India celebrate victory in the World Twenty20 final
The reception by the public, the media and the players has exceeded our expectations

ICC chief executive Malcolm Speed on the World Twenty20

The meteoric success of the first World Twenty20 will not lead to fewer 50-overs-a-side matches, insists the International Cricket Council.

There have been calls to drop the Champions Trophy event following the successful debut of the shorter format and India's eventual victory.

But ICC chief executive Malcolm Speed told BBC Sport: "We are committed to the Champions Trophy in 2008 and 2010.

"We have a problem of fitting Twenty20 into the international calendar."

There will be another ICC World Twenty20 in England in 2009.

But Speed claimed 50-over internationals - such as the four-yearly World Cup, the Champions Trophy and most limited-overs series between member nations - would not diminish in importance.

BBC Sport's editor Mihir Bose

He said: "Everyone is very pleased with the success of the [Twenty20] tournament.

"We thought it would be well received in South Africa, and the reception by the public, the media and the players has exceeded our expectations.

"I don't agree with much of the criticism about the last two World Cups, although some of it is valid.

"But in any event we're very pleased that we've had a very successful event."

The World Cup in the Caribbean earlier in 2007 was criticised for having draconian regulations for spectators and half-empty grounds due to high ticket prices.

At the World Twenty20, tickets were cheap, grounds were full, and the fans were allowed to bring in huge flags - which created a spectacular atmosphere for the final between India and Pakistan.

The ICC World Twenty20 was a predictable hit with the fans
The ICC World Twenty20 was a predictable hit with the fans

"There were an amazing number of flags," said Speed.
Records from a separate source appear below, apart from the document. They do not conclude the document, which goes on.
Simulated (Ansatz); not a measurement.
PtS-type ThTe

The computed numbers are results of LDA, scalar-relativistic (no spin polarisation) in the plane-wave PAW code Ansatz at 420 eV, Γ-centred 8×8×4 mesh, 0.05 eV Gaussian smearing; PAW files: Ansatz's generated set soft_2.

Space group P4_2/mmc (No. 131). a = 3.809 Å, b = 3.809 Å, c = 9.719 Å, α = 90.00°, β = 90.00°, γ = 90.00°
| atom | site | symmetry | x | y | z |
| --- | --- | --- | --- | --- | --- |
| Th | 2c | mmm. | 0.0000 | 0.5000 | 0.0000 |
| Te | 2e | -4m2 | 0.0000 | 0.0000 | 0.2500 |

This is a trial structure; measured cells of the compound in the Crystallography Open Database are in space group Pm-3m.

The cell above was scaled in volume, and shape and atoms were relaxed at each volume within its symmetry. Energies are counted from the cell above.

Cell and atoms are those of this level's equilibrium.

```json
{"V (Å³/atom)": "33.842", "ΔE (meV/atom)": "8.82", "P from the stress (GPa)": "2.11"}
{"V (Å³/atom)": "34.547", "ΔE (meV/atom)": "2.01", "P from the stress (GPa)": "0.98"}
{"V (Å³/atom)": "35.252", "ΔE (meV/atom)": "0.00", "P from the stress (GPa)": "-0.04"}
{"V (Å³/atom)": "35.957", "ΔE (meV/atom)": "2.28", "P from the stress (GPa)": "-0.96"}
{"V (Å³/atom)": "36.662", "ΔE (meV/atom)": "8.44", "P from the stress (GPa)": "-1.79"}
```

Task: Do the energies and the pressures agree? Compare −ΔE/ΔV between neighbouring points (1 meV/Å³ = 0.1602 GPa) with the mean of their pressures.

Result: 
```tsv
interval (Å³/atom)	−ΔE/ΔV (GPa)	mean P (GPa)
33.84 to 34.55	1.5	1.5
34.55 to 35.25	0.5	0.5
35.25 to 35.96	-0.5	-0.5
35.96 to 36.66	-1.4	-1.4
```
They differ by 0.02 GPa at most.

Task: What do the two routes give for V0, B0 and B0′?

"We try to learn from previous events; the fans seem to want to bring their flags in, and express their patriotism for their country so it was great to see that."

He acknowledged that the ICC faced a challenge to fit a third format of the game into a calendar already packed with Tests and 50-over internationals.

But he confirmed that the next World Cup would be much shorter, down to five weeks from seven.

In addition, the 2008 Champions Trophy would be completed in just over two weeks.

"We are committed to the Champions Trophy," Speed insisted.

"It will be an eight-team event, with two groups of four - a short, sharp tournament with the best teams playing in Pakistan next year in September. I think that will be a great event.

"It's a terrific problem to have, now we have three forms of the game.

"As cricket administrators we are very committed to Test cricket, the primary form of the game - it's important we preserve and maintain that.

Olympic sport?

"Fifty-over one-day cricket has proved to be very popular - we have just seen in England a seven-match series with sell-outs in every venue.

"So far the policy is that we have limited the number of international Twenty20 matches each team can play - three home matches and four away matches in a year.

2008: Champions Trophy, Pakistan (50 overs per side)
2009: World Twenty20, England
2010: Champions Trophy, West Indies
2011: World Cup, South Asia
2012-14: Two Champions Trophy and one Twenty20, or vice versa

"We'll review that but at this stage we are very comfortable with that formula."

Speed did concede that if cricket ever became an Olympic sport, Twenty20 would be the best format.

But his view that the Champions Trophy will continue, albeit in a shortened format, may well still disappoint many observers of the game.

BBC cricket correspondent Jonathan Agnew said on Monday: "I don't see how they can seriously consider running three global tournaments in a four-year cycle.

"Something has to go and hopefully the Champions Trophy will get cut."


But the ICC was roundly applauded for its handling of the World Twenty20.

The Independent's cricket correspondent, Stephen Brenkley, said on Test Match Special: "I would go so far as to say it's world cricket reborn, and most importantly the players have embraced it as well."